Leaders of the Evangelical Generation: John M. Perkins. Community organizer
[I am working on a project that may become a book on the most influential evangelicals leaders of our generation, since 1976, and the impact they’ve had on the church and their times. I will introduce them briefly on this blog from time to time. Who should be on this list?]
John Perkins is a bridge from struggles of the civil rights movement to calls for evangelicals to “let justice roll down” to the poor and oppressed. A careful activist, Perkins inspires a new generation of Christians involved in social justice as chairman of the Christian Community Development Association (CCDA). He says he seeks to “fill the vacuum of moral, spiritual, and economic leadership that is so prevalent in poor communities by inspiring people to develop themselves and their community through the gospel.”

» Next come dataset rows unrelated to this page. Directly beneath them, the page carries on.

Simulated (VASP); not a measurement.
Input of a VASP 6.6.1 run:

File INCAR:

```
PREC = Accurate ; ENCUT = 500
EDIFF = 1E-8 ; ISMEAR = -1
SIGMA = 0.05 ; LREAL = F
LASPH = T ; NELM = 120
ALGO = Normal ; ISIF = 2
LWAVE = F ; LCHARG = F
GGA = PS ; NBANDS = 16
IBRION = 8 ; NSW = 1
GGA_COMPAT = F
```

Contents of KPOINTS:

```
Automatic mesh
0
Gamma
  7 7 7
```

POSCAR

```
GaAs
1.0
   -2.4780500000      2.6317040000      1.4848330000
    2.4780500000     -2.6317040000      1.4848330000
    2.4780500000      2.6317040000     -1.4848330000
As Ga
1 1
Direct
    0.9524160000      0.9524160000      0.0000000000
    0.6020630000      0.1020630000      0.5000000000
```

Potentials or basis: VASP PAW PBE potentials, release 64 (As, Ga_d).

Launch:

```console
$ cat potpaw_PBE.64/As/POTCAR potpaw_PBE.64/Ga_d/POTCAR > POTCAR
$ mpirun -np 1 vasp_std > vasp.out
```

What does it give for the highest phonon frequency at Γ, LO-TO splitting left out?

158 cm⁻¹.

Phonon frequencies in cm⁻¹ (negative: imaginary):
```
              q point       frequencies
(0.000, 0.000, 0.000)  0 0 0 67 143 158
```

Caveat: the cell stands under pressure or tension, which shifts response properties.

When John Perkins meets with colleagues on boards and planning groups, he doesn’t seem angry, but cheerful, even grateful. He listens more than he speaks, but when he speaks, he does so with conviction. Perkins is an outspoken but gentle speaking man whose words and actions have thundered and shaken the evangelical establishment and complacency about the needs of many parts of the community that are being left behind.
A sharecropper’s son who grew up in New Hebron, Mississippi, in terrible poverty, he fled the Deep South to California at age 17, after his older brother’s murder at the hands of a town marshal. He vowed never to return.
But after his Christian conversion in 1960 he returned to Mendenhall, Mississippi, where he and his strong wife Vera Mae, founded Voice of Calvary Ministries to evangelize and work in community development. There, VOC started a church, health center, leadership development program, thrift store, low-income housing development, and a training center. Perkins also started development projects in the neighboring towns of Canton, New Hebron and Edwards.
Other the years, he never backed down from injustice, and his support and leadership in civil rights demonstrations resulted in repeated harassment, beatings and imprisonment (he was arrested and jailed during a protest as recently as 2005).
In 1982, the Perkins family returned to California and lived in the city of Pasadena, where John and Vera Mae founded Harambee Christian Family Center in northwest Pasadena, a neighborhood that had one of the highest daytime crime rates in California. Harambee is yet standing, running numerous programs–including after school tutoring, Good News Bible Clubs, an award-winning technology center, summer day camp, youth internship programs, and a college scholarship program.
In 1983, while yet in California, Perkins and his wife, along with a few friends and other major supporters, established the John M. Perkins Foundation for Reconciliation & Development to support their mission of advancing the principles of Christian community development and racial reconciliation throughout the world.
Perkins is the author of nine books, including A Quiet Revolution, Let Justice Roll Down, With Justice For All, Beyond Charity, He’s My Brother, Resurrecting Hope, and A Time to Heal, and has written numerous chapters in others.
His strategy has always included not only community action, but also infiltration of the largely white evangelical governing structures. He has served on the Board of Directors of World Vision, Prison Fellowship, National Association of Evangelicals (NAE), Spring Arbor College, and fifteen other boards.